By Carlotta Gall
New York TimesFebruary 20, 2003
More than a year into his mission here as United Nations special representative, Lakhdar Brahimi, the former foreign minister of Algeria and a veteran peacemaker in Afghanistan, has been warning people that the peace here is not yet irreversible.
As the prospect of war in Iraq looms, Mr. Brahimi predicts that in its current weak state, Afghanistan will not be able to withstand the buffeting from all sides. Activity by the Taliban and Al Qaeda has been increasing in the border areas and could garner more support as popular unease over a war in Iraq grows, he said.
"I am very concerned" about the prospect of a war, Mr. Brahimi said in Kabul. "Just looking at it from the narrow prospective of Afghanistan, we fear that it will have negative results." A war could cause unrest in neighboring countries, particularly Pakistan, to grow, he said. As for Afghanistan, he fears that it will be abandoned once again just as the fragile peace here is entering its most delicate phase.
Despite assurances from Washington that no matter what happens in Iraq, Afghanistan will not be forgotten — including a personal promise from Secretary of State Colin L. Powell in January — Mr. Brahimi says his experience leads him to believe otherwise. "There are only 24 hours in a day," he said. "If you are forced to spend 20 hours on Iraq, then clearly you are not going to have much time on anything else, however much you would like to."
Afghanistan is looking much better than it did 14 months ago, when, as the Taliban fell, Mr. Brahimi helped forge the Bonn agreement for a transitional government to lead the country up to national elections in 2004. As the United Nations' special representative here, he took on responsibility for the United Nations' large-scale civilian aid, human rights and political program. But he says that the job is only half done and that full international support is still essential for its survival. Building the state has barely started. Afghanistan has no functioning national army, police force or judicial system yet — all projects that are dependent on foreign aid. A United Nations program for the disarmament and demobilization of armed fighters has not even begun. Reconstruction, essential to create jobs, has not yet reached a point at which it is having much of an effect.
On the political side, the Taliban have refused to accept defeat and still claim a right to rule. Other political parties and groups that were left out in the Bonn agreement are demanding a share of power, and there is interference from neighboring countries, particularly Pakistan. Furthermore, this country of more than 20 million, mostly illiterate, unregistered citizens, is supposed to organize elections and vote 18 months from now for a new national leadership and constitution.

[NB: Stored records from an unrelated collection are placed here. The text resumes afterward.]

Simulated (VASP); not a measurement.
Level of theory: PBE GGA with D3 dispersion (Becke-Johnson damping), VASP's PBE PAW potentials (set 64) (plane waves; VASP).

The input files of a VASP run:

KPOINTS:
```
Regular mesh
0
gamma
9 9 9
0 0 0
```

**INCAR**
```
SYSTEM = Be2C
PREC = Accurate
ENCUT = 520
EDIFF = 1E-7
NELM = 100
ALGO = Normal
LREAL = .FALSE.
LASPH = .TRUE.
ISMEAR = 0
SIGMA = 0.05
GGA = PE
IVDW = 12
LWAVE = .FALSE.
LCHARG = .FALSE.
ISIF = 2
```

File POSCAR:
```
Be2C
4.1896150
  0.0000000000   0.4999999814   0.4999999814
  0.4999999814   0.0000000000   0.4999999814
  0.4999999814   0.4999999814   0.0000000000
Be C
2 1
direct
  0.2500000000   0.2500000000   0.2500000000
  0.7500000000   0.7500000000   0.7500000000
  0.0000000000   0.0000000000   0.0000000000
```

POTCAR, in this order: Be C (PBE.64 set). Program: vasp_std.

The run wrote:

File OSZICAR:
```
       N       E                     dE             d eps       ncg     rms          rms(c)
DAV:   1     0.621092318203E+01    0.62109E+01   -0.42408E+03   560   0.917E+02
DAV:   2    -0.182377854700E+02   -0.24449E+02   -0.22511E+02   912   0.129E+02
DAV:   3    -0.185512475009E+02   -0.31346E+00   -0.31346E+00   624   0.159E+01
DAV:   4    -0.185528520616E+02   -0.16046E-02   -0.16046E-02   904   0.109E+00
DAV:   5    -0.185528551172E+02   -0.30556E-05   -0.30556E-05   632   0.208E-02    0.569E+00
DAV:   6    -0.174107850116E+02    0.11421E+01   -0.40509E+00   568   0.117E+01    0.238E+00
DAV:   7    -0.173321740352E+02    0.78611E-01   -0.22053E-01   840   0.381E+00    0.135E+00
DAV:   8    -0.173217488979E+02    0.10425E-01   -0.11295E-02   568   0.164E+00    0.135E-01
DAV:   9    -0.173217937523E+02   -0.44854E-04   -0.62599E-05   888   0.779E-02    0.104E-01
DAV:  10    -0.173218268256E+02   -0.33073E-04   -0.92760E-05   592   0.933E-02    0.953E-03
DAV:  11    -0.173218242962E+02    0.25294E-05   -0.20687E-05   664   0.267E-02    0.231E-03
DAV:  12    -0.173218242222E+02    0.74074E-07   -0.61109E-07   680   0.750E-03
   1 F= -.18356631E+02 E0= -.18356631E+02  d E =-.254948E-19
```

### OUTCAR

Mr. Brahimi was considered a good choice his job, with experience of his own country's upheavals and his work mediating the end to the civil war in Lebanon. But his situation in Afghanistan is, by his own admission, a peculiar one. The United States-led coalition is still fighting a war against rebel forces in various parts of the country, while Mr. Brahimi is trying to manage peace efforts. This creates, in effect, two parallel outside powers in the country, and some United Nations officials complain that the aims of the American military seem to contradict the country's long-term needs for peace and reconciliation.
Mr. Brahimi's view for the future of Afghanistan remains full of "ifs," and he warns that without full international backing for the next two years, the country may not be able to stand on its own feet. "If the support of the international community is there for another couple of years, and if our ideas concerning the national army are really moved forward," and then if a police force and a judiciary are created, then success is possible, he said. "And if to put — as it were — the roof over the house, we manage to organize a credible, fair, free election 18 months from now, you will have your state," he said.